Glasgow Film Theatre (GFT) launched Visible Cinema, a monthly Film Club for deaf and hard of hearing audiences, in March 2015. Developed in partnership with Film Hub Scotland and Solar Bear, and with funding from Creative Scotland, this is the first initiative of its kind in Scotland. The aim of Visible Cinema is both to bring awareness to cinema access, and to provide a relaxed and welcoming environment in which those who are deaf or hard of hearing can enjoy a range of films.
Visible Cinema will run for ten months and includes captioned, subtitled and British Sign Language (BSL) interpreted screenings, followed by a post film discussion.

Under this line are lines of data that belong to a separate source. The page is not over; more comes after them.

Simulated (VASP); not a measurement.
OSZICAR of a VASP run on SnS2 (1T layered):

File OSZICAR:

This pilot scheme will enable GFT to develop the tools, knowledge and methodology to deliver a high quality, engaging programme of film for deaf and hard of hearing audiences. At the core of this programme is a holistic approach to access, which includes staff training (basic BSL & deaf awareness training), availability of a hearing loop system and infrared in the cinema, social activity, BSL interpreted discussions and participant feedback. Film Hub Scotland is planning to use this model to roll out similar film clubs throughout cinemas in Scotland.
This new programme will bring more awareness to cinema access for the deaf and hard of hearing community – addressing issues such as more suitable film screening times, deaf and hard of hearing awareness training for staff and looking at ways we can enrich the overall cinema experience. We’re excited to be leading on this project with our partners Creative Scotland, Solar Bear and Film Hub Scotland.
Development of Visible Cinema
In recent years cinema exhibitors have made great strides to ensure their venues are accessible. Personal audio-description equipment has given blind and partially sighted people the freedom to watch a wide range of cinema and the CEA card has provided free cinema tickets to carers to enable people who need assistance to attend screenings with confidence. Other initiatives such as Autism Friendly Film Screenings have helped audiences previously excluded from the cinema-going experience to participate.
However the provision for deaf audiences – while improving – has been less than ideal. This pilot programme seeks to address failings in current provision, and also seeks to build knowledge and understanding to create a cultural shift in how cinemas provide programming for Deaf and Hard of Hearing audiences.
Last year, GFT held focus groups to gather feedback and input from the Deaf and Hard of Hearing community. Focus group participants described their cinema experiences and expressed an overall preference for watching captioned and subtitled films rather than BSL interpreted screenings. However they felt their film choices were very limited. Participants also recommended and emphasised the importance of Hard of Hearing and Deaf Awareness training for cinema staff.
GFT is working closely with Solar Bear in the development of the Film Club, which is based on their successful Deaf Theatre Club model. At the core of this approach is a holistic approach to access, which includes staff training (basic BSL & deaf awareness training), availability of a hearing loop system and infrared in the cinema, social activity, BSL introductions, post film discussions and participant feedback.
Film Hub Scotland will promote advocacy for Deaf and Hard of Hearing audiences within the wider film industry and community. The learning from the pilot scheme will enable GFT to develop the tools, knowledge and methodology to deliver a high quality, engaging programme of film for Deaf and Hard of Hearing audiences. Film Hub Scotland aims to use this model and roll out similar film clubs throughout cinemas across Scotland.
This project was developed as part of Creative Scotland’s Promoting Equalities Programme.